Updated: Aug 20, 2021
There is the old saying that practice makes perfect. Malcolm Gladwell, in his book Outliers, goes as far as to state it takes 10,000 hours of work to become an expert.
However, that can be completely turned on end by merely practicing smartly. When I first started, I never recorded my games. Instead, I lived session to session, believing I was doing well and improving. However, I always had a nagging suspicion I wasn't doing as well as I thought.
After watching more hours of Critical Role, I finally realized I needed to record myself in some capacity. Doing so would allow me to play back and review how I was really doing. At first, I started thinking of a production studio. I planned on getting multiple microphones, some high-quality video cameras, the whole 9 yards. So I whipped out the wallet, fired up Amazon.com, and then realized that was not the goal of what I needed.

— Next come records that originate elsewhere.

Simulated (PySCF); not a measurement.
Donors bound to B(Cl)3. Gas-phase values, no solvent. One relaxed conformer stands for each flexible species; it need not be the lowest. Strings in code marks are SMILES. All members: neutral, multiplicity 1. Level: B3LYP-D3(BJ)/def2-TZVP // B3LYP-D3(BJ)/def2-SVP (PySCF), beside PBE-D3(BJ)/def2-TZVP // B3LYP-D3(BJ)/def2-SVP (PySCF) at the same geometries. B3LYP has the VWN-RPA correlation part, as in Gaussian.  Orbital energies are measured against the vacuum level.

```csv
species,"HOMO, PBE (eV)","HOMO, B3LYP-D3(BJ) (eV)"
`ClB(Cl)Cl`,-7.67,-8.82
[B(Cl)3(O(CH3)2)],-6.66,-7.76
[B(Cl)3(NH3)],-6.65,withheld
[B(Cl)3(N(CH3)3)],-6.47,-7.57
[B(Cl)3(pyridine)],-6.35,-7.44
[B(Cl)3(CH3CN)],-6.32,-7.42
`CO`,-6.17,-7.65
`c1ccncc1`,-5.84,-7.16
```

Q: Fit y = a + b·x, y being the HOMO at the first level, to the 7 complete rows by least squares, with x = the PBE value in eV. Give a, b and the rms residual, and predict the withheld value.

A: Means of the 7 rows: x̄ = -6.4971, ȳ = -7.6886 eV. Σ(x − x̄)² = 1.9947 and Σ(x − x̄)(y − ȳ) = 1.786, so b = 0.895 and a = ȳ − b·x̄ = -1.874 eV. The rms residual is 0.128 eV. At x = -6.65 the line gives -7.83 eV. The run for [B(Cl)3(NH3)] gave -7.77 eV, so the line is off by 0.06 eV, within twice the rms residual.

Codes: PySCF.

I had been looking for a way to record myself and my table to identify areas I lacked and how I could improve and not spend thousands of dollars.
With this new mindset in front, I went to work on how I could do this. I first used my laptop - which was pretty bad for sound quality and couldn't even capture me sitting in front of it well. Then I moved to my Logitech camera mic, which was better, but still not what I was looking for as the table I was responding to wasn't being heard on the audio. Finally, what I landed on was the Blue Snowball USB microphone.
link: Blue Snowball
I picked this product because of the omnidirectional capturing of the room and the ease of setting up. It also stopped the need for purchasing multiple microphones to capture the room. An expense that can quickly lead to $500+ in purchases. It is an excellent gateway product and serves the purpose of simple recording for self-improvement, which was the goal.
It was easy to set up - it was just one flip of the switch for the omnidirectional pick-up, followed by the plug-and-play connection to the laptop. For my table of seven, having the mic sitting next to me, I can hear everyone's dialogue, my responses, and the chatter at the table when I go back to listen. Goal achieved.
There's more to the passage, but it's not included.